|2005 Turnout 30.61%|
|Final semi-official/City Clerk|
|2001 Turnout 37.67%|
It's late, so here's just a few scraps out of my notebook of the night:
Villaraigosa meets the media today at 9:30 in the Crenshaw area, then probably makes a not-officially-scheduled visit to the City Council chambers before heading to Taft High School in Woodland Hills. Hahn faces the cameras at noon at his Wilshire headquarters.
Villaraigosa, joined on stage by all four of his children and his wife Corina, thanked his late mother Natalia at length. He also mentioned Herman Katz, the high school teacher he credits with shaping his life, and requested a moment of silence for the late labor leader Miguel Contreras, "my brother...we love you Miguel."
The other big winner of the night seems to be Councilman Jack Weiss. He jumped on the Villaraigosa express early and was tapped to introduce him on Tuesday night, over Speaker Fabian Nuñez, state Democratic chair Art Torres, or Council President Alex Padilla (who all spoke briefly.)

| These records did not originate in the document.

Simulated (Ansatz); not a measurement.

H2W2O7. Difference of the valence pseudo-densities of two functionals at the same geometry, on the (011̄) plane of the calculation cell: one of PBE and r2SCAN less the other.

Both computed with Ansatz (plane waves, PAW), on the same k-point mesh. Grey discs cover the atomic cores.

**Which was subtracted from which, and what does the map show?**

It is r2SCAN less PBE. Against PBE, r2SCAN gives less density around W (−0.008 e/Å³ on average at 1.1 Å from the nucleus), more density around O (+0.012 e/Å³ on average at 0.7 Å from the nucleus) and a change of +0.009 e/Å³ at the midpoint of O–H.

School board president Jose Huizar looks to be the Villaraigosa camp's favored successor as councilman from the 14th district. A special election will be held.
Councilman Tony Cardenas owes Steve Lopez a steak. On primary election night in March, Cardenas bet the Times columnist that Villaraigosa wouldn't win, saying Los Angeles wasn't ready to elect a Latino. After holding out to the end before endorsing Villaraigosa, Cardenas was conspicuously absent from the speaker lineup at the election party.
Marc Cooper was the first of the Huffington Post bloggers to get an entry up on Villaraigosa's win. The L.A. Times blog drew an assortment of posters, including Patt Morrison and Steve Lopez from the staff, D.J. Waldie, Richard Riordan, Hugh Hewitt, Joel Kotkin, Carol Platt Liebau, Linda Griego, Joe Domanick, David DeVoss and Anthony York. All have bios and photos over there.
That second indictment in the City Hall influence investigations that Assistant U.S. Attorney Adam D. Kamenstein advised the court was coming never did happen.
A Hahn email sent before the polls closed claimed in a big headline that an exit poll showed him tied at 49%. The email never says another word about the alleged poll. Another Hahn email on Tuesday took a final swipe at Villaraigosa's past leadership of the ACLU.
Villaraigosa actually got more votes in 2001, but Hahn's collapse was utter. More than 120,000 votes he received last time weren't there for him on Tuesday. And, for the record, my guess on the outcome was way wrong. I undershot Villaraigosa's margin by half, predicting he would only win by 7 to 9 points.